Antonio Gramsci was a Marxist with a twist. His twist--a brilliant insight, actually--is something conservatives should be studying since it was the ideological basis for the wildly successful cultural revolution that American society underwent in the 1960s.
You can get the details of Gramsci's life here if you like. Being a Marxist meant several things: Economically, it meant he was a communist, hoping for a utopia where all material needs were met by holding all means of production in common (no private property). Being a Marxist also meant Gramsci was implicitly a materialist, meaning that empirical matter was the only reality (i.e., no afterlife). This makes the quest for an earthly utopia the highest good, one that justifies all means undertaken to attain it. (Compare the frightening devotion of al-Qaeda, an aspect that liberals fear without distinction in all persons of religion.)
Gramsci's insight was characteristic of Western Marxism's focus on political and cultural issues: namely, that the worldwide economic Revolution had not taken hold in the West because of the strength there of non-economic ideologies. Some of the non-economic ideologies that resisted communism were:
1. Theism, including a belief in an afterlife where we are judged;
2. A morality that holds immaterial goods higher than material ones -- that the good of giving, for example, is more beneficial to man than the acquisition of material goods.
3. A view of human dignity that respected individuals enough to leave them in charge of the material goods they produced, even while calling them to better themselves by the act of giving to their fellow man.
Ask yourself how prevalent these are in our society today, or how comfortable you would feel talking about them out loud, and you will see the success of the cultural revolution. Antonio Gramsci's insightful twist on Marxism was that these ideologies were in fact hindering communism by being so entrenched. He called this "cultural hegemony."

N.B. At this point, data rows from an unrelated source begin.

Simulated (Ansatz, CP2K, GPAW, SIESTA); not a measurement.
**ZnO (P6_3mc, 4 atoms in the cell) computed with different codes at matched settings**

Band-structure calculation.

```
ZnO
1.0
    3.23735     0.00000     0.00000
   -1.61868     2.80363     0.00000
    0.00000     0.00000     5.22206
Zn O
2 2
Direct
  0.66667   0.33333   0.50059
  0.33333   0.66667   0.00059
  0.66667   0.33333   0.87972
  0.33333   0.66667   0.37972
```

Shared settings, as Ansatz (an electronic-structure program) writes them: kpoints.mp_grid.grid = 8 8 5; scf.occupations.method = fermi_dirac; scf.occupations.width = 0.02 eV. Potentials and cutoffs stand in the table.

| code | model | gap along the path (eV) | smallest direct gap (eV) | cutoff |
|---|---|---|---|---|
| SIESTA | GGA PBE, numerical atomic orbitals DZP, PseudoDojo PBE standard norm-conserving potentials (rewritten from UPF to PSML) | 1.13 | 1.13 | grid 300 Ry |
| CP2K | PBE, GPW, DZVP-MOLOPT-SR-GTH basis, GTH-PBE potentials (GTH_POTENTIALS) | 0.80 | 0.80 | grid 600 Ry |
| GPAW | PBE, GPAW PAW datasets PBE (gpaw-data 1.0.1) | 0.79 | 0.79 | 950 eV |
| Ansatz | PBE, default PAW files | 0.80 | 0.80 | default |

So Gramsci came up with a plan.
Quite simply, the plan was that in order to prepare Western society for the economic revolution of communism, communists needed first to focus on reversing these important, indeed characteristic Western concepts. In other words, communists needed to undermine the ideological basis for Western morality, and really for Western Civilization. In this way Gramsci is the true father of the cultural revolution in the West, because it was Gramsci that called for a conscious, deliberate, "infiltration" of the institutions of civil society (as opposed to political society) that strengthen, promote, and pass on (the meaning of the word tradition) these important Western ideals. We know it worked: the educational system has been so masterfully taken over, and those vital Western ideals are therefore not being passed on. Even more, the literature and agenda of the National Education Adminstration make it the strongest, most obvious modern-day standard-bearer of Gramscian ideology. The cultural and moral achievements of Western civilization have been not refuted, but replaced nonetheless.
What should conservatives take from the study of Gramsci? Two things, at least:
1) It means we must beware of focusing too much on process, to the neglect of the personal. Gramsci drew a clear distinction between political society and civil society, and his liberal ideological heirs have understood and assimilated its significance far better than conservatives. To wit: the anti-abortion movement's number one goal is one of (political) process -- overturning Roe v. Wade -- while things like presidential election losses are counted the biggest setbacks. Meanwhile liberals are famous for being "community organizers" and address their propaganda more successfully to the average working guy--Joe the Plumber notwithstanding. (I use the term propaganda impartially, since our side needs to use propaganda better: more on this in another post.)
If there is one thing I took with me from my years in the Legion of Mary, and keep to this day, it is an appreciation for personal contact. We cannot simply reason our way to a society that sees the evils of things like abortion, since it is not mainly reason that has led people astray; the rationalization comes after the decision has already been made in most cases. Nor can we have any hope of ultimate victory at the level of president, congress, supreme court, or anything else, as long as the society that keeps electing them (or those who appoint them) continues on the path it is on.
McCain in his concession speech was right: the American people did speak clearly in the 2008 election. Which means the next step isn't just to try and win another election, but to educate and convince the people. This is a difficult challenge, to be sure, but it is exactly the one that Gramsci's followers faced, which leads me to the second thing conservatives should learn from Gramsci.
2) We must plan to infiltrate the institutions of civil society that now maintain "cultural hegemony" in favor of the Left. As Gramsci's people did before them, we should try to encourage conservatives in large numbers that if they are serious about fighting the culture war, they should keep their heads down and their mouths shut until they are actually in charge of schools, newspapers, film companies. And not just versions of these things that barely, technically count, but ones in the mainstream.
This is an ambitious plan, and I don't know if it will ever happen, mainly because the various groups of conservatives are so frustratingly difficult to unite (look at how many anti-abortion and pro-life groups there are, all following their own strategies with no coordination with the others--what a waste of resources!) In fact it has been tried in part in the past, but failed usually because it was executed in a crude, obvious, or harsh manner. But the more we are willing to adopt strategies that work, in ways that are tailored to a truly understood target audience, the more we will truly do justice to the causes we say we wish to fight for.